Wills v. Taylor

193 Mass. 113 | Mass. | 1906

Hammond, J.

The jury specially found that the doors of the elevator well were open at the time the plaintiff went to the building, and that she never had been there before. The evidence warranted those findings. The defendants were the owners of the building, and it was in their charge and possession. While it is true that some repairs had been going on, yet on cross-examination one of the defendants testified that on September 29, the day of the accident, the work was substantially done. He testified : “ The plumbers had been out of there three weeks. There were no carpenters there and no paperers there. There was one painter there. I understand that he was gilding the picture mouldings. There were two men on the outside of the building. No one else was in the building except one tenant *115(Miss Burns) and we did not depend upon her to see that the elevator was taken care of or the elevator doors closed. She didn’t use the elevator but her friends might have used it.” In a word, the premises were under the charge of the defendants the owners, and upon them rested the duty of using reasonable care to see that they were safe.

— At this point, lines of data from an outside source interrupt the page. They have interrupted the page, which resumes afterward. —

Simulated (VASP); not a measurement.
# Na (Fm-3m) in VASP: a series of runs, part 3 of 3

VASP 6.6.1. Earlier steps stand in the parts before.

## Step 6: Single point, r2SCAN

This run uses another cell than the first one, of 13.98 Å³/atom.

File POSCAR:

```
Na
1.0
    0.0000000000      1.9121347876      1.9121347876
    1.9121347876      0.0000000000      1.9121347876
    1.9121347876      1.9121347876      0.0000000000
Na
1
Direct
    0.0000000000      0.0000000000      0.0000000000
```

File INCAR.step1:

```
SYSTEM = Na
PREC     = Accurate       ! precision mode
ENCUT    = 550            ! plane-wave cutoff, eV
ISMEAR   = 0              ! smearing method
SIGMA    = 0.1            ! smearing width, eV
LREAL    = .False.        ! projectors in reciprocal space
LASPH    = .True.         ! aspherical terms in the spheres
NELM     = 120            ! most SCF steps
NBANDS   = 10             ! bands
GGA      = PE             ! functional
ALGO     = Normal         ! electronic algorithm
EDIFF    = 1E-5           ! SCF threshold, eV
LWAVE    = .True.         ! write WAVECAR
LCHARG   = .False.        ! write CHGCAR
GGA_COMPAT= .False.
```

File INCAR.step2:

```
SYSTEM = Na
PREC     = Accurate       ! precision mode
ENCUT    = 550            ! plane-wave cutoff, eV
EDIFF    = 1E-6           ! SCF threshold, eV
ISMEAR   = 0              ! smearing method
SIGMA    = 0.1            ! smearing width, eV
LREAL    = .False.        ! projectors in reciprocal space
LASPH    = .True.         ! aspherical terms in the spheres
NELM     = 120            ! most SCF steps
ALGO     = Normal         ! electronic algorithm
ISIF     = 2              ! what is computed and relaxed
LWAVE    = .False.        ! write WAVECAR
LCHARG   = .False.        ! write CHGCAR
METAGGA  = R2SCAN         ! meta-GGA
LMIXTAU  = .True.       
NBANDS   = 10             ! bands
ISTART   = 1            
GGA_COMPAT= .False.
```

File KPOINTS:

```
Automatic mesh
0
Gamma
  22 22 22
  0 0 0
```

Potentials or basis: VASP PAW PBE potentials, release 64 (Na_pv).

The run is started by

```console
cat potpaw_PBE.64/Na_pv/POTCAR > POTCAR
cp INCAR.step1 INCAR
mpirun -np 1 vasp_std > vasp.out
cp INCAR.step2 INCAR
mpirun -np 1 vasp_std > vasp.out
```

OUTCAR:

By their invitation the plaintiff went to the house for the purpose of examining it as a prospective tenant. The hallway was narrow. At the rear end of it as originally built there was a door containing ground glass panels, which opened into a doctor’s office. Subsequently an elevator was put in by the defendants’ predecessor at the rear end of the hallway, with doors opening into the hallway. The door to the doctor’s office was left unchanged except that a bar was put across it so that it could not be used. The elevator occupied substantially the whole width of the hall. When the doors of the elevator well were open and the car was as high as the second floor, this ground glass door was plainly visible “ on account of the light the other side of it,” as one witness testified. The hallway was quite dark, one witness testifying that she “should say it was not light enough in the hall to see anything except the door with the ground glass ” which was in the rear.

As to the manner in which the accident occurred, the plaintiff testified as follows: “I went to the block, and found the outside door wide open. I went in and went along the side of the stairs [on one side of the hallway] and saw a door with two panes of frosted glass, and I thought it was the kitchen or dining room. It was so dark I could see only that door. . . . As I did my own cooking, I thought I would like to see the kitchen and, as I was going along, I put my hand out in front of me, as I once ran against a door in the dark. I didn’t run it along the side of the house. I could see nothing but that door with frosted glass in it at the end of the hall, and I went along and found myself falling. I opened no door, and saw no door but the one I supposed was the door going into the dining room, that is, the door with the ground glass in it. I saw nothing except that. I did not know there was any well there. I supposed I was going to the dining room, and I remember myself falling, but don’t remember hitting the bottom or anything at all.”

*116She was found shortly afterwards at the bottom of the well, nearly, if not quite, unconscious. At the time she was found the doors of the elevator well on the hall floor were open and the car was above at the second floor.

Upon the evidence the jury might well have found that in view of the darkness of the entry, the existence of the elevator well, the appearance of the glass door, and their relative situation, there rested a duty upon the defendants to caution the plaintiff, and that in failing to give such caution the defendants were negligent. And the jury might further find that the plaintiff, being by the invitation of the defendants upon the premises for the purpose of examining them, was justified, in the absence of any information or caution to the contrary, in thinking that the door led to some part of the tenement and in trying to reach it as she did.

Exceptions overruled.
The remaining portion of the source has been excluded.